Making a start-up business successful takes inspiration, planning and a lot of hard work. If you're starting an online business, you need to do all of these as well as take into account how ecommerce differs from selling in a physical shop.

One of the biggest distinctions between selling online and selling in a physical shop is that your products are sold sight-unseen. You can't try on a dress in an online shop, smell a fragrance or see how fast a computer system runs your favourite game. Visual appearance and trust are therefore absolutely critical to your success in an online business. As well as store promotion. One huge advantage online sellers have over their storefront counterparts is the ability for your customers to buy it now. They don't have to leave their homes to get something delivered to their door. If they know what they want, online is where to buy it.
The store that looks great and makes buying easy to do can therefore be a huge success. Online stores are also great for people selling hard to find items. A retail department store may not stock every size, offer every colour, or sell unusual items that may not have mass market appeal. This is the perfect territory for online stores and where they can really excel.

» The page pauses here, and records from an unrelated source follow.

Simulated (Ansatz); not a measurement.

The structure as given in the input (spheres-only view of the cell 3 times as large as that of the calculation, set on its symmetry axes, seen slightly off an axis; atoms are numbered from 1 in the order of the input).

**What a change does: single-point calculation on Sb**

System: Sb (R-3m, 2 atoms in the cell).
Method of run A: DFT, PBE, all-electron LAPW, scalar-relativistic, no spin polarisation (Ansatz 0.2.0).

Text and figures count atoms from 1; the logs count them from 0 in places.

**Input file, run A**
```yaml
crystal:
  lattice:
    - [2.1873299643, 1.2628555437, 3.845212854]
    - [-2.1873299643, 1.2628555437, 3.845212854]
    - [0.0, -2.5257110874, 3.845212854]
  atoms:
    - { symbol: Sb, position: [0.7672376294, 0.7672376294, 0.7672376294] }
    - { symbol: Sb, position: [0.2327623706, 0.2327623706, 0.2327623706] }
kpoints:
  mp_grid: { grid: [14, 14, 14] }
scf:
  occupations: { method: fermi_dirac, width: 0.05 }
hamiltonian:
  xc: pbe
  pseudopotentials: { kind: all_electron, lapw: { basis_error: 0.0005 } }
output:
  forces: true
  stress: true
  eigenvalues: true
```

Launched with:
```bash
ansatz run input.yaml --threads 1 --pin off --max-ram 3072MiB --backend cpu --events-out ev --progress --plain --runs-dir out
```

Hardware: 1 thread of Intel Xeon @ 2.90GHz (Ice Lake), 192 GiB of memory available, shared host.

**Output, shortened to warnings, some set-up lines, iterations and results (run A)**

An online shopping cart is the process of buying online. Just like a in a physical store where customers pick up items off the shelf and put them into their shopping trolley and take it up to the counter to pay, an online store does this in website space. Products are displayed online and customers can select the various options and add them to their shopping cart. When they've finished shopping, they can proceed through a secure checkout process. When shopping for shopping carts, look for features to turn browsers into buyers - like offering wishlists so customers can keep a track of products they might like to buy and come back to buy them later.

Putting in the time to manage and promote your site is an important
consideration online. Getting your site up and running is one thing, but you
will need to keep your products up to date (as your suppliers may change or add
new product lines over time) and keep the products fresh in order to keep
customers coming back. Of the websites that fail online, many do not because of
their products, shopping cart software, or look, but because the store owners
did not have the time to put into promoting and maintaining the website.

Would you try and set up a book store in the middle of the Sahara dessert? Even the best looking site stocked with the best products in the world will not succeed unless customers can find your website. Getting traffic to your website is partly an art and partly a science and relies on you doing a number of things well:
- Encouraging other websites to link to you
- Ensuring the content of your site (product descriptions, supporting pages) are well written
- Promoting your website through as many means as possible.
The art of optimising your site so it has the best possible chance of appearing high up in search engines can take time and repeated effort over time to show results, so in the short run paid forms of advertising and other offline marketing techniques like direct marketing are often used initially by start up businesses.

Auctions are a great way to sell online, which is why auction websites are so
popular in Australia and overseas. The main advantage of having a
shopping cart website instead of or in addition to running online
auctions is that you can sell your products as many times as you like without
paying a fee per listing or per sale - nor do your products expire and have to
be relisted periodically.
Even more importantly, auctions are a temporary sales tool where customers are
in the mindset of shopping around for the lowest price. You often have limited
control of what you can and can't say in an auction and are creatively bound by
the limits of the auction software. But they are good for driving short term
traffic. Your own website can help you build your online brand, encourage
loyalty, and have a higher return on your sales (as most good ecommerce
providers won't take a cut of your sales).
For these reasons many successful online traders operate both auction websites
and their own shopping cart ecommerce website.